Whenever I attend events outside of my professional area, the question is inevitable: What is a Textile Engineer? What are the skill sets required? Do you buy fabrics, print, dye or design?

Textiles has been on of the most profitable businesses in our global market. Without the investment in R&D apparel retail companies wouldn’t be able to continue production and deliver a finished garment.

It seems much more interesting than what it sounds, so I decided to dedicate this post for those students who are contemplating on the idea of becoming a Textile Designer or Engineer. Both lead to the same path, which is understanding the Design's team concept, sourcing, negotiating and modification of yarns and fibers to guarantee differentiation, quality, and exclusivity between your product and the main competitors in the field ( Active wear, Haute couture, lingerie, etc…)

If some are still wondering what the heck does a Textile Engineer and is it worth a shot at studying to become a professional in this area, I will try my best to explain in a nutshell.

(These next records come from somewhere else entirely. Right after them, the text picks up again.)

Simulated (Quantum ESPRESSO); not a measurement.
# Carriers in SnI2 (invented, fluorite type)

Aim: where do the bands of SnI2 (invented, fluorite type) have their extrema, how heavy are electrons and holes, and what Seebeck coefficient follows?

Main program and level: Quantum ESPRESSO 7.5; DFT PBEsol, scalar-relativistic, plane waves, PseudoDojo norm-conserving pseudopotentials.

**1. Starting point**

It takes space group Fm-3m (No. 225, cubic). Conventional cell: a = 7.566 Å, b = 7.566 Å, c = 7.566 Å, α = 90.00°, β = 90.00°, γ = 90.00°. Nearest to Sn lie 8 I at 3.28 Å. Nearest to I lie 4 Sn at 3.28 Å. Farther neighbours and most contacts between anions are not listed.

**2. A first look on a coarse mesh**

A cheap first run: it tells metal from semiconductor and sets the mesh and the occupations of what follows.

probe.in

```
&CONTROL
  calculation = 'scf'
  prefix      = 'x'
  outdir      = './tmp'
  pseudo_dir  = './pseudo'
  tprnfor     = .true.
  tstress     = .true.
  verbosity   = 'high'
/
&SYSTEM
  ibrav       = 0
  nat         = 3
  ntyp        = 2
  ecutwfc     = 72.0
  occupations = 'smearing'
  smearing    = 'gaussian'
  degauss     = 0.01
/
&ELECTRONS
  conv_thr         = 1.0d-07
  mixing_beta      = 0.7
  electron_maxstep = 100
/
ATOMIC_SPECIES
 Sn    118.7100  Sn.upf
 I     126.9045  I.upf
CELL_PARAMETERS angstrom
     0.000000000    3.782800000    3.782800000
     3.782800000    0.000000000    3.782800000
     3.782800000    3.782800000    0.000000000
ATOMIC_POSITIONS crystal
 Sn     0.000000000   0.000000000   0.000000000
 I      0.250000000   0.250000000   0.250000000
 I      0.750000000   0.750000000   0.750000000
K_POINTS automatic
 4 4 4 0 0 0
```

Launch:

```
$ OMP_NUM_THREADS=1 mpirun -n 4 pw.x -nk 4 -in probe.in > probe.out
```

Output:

Every collection has a concept developed. The design team travels abroad and researches what are the main trends for the next season. What color, shape, cuts, and looks will be seen on the runways and streets in one year from the beginning of their initial research. In the meantime the Textile Engineer is also traveling to research new mills and vendors that have new fabric, trims collections and specially the ability to produce top of the state quality to the product being delivered to it’s customers.

With that being said, the Textile Engineer or Raw Materials Manager will set the first meeting with the design team, merchants, buyers, sourcing, operational team and line product managers to present what are the next fabric directions and how that aligns with the collection. Pricing is a huge concern when developing each fabric, and how it is possible to can manipulate the surface, creating a novelty without breaking the bank.

If all of this seamed boring, here is finally the rewarding and fun part of the process:

Manipulating a surface of a woven or knit requires knowledge in the construction of both, and how many chemical processes can affect the finished garment. Softness, shine, stretch and recover are discussed many times during the collection to prevent unsatisfactory results..

You will be responsible to negotiate pricing, depending on the market commodities or simply an average of what is a fair expense based on your experience and previous collection with that same supplier. That is why it is crucial to maintain a supplier scorecard that will facilitate your planning along the way.

The next step will be followed by testing’s.... such as flammability, pilling, stretch and recovery, transparency, lab dips (color approvals), fabric library management and imputing all information’s through a software called PLM or PDM. This will also ensure an accurate communication with all the mills and vertical vendors that will be involved on developing each fabric and trim for it's correspondent garment.

That explanation really is a very brief description on the daily duties of my profession and so many others. It takes persistency, expertise, patience, and personal skills since you will be dealing with a small industry even though it might appear to be a large sector.

I would suggest also instructing yourself in the chemical area, since it will come in handy during partnerships with companies that develop Lycra, dyes, polymers and washes.

The FUN FACTOR? - Looking at a finished product and knowing that you and your teammates developed a product that will be unique,everlasting and never ordinary.

I hope that this article helped many of those interested in developing a career as a Textile Engineer. For further information, I am more than happy to assist any questions.


Wishing all the best luck and success! After all, this world needs a little creativity and aesthetic in everyone’s clothing.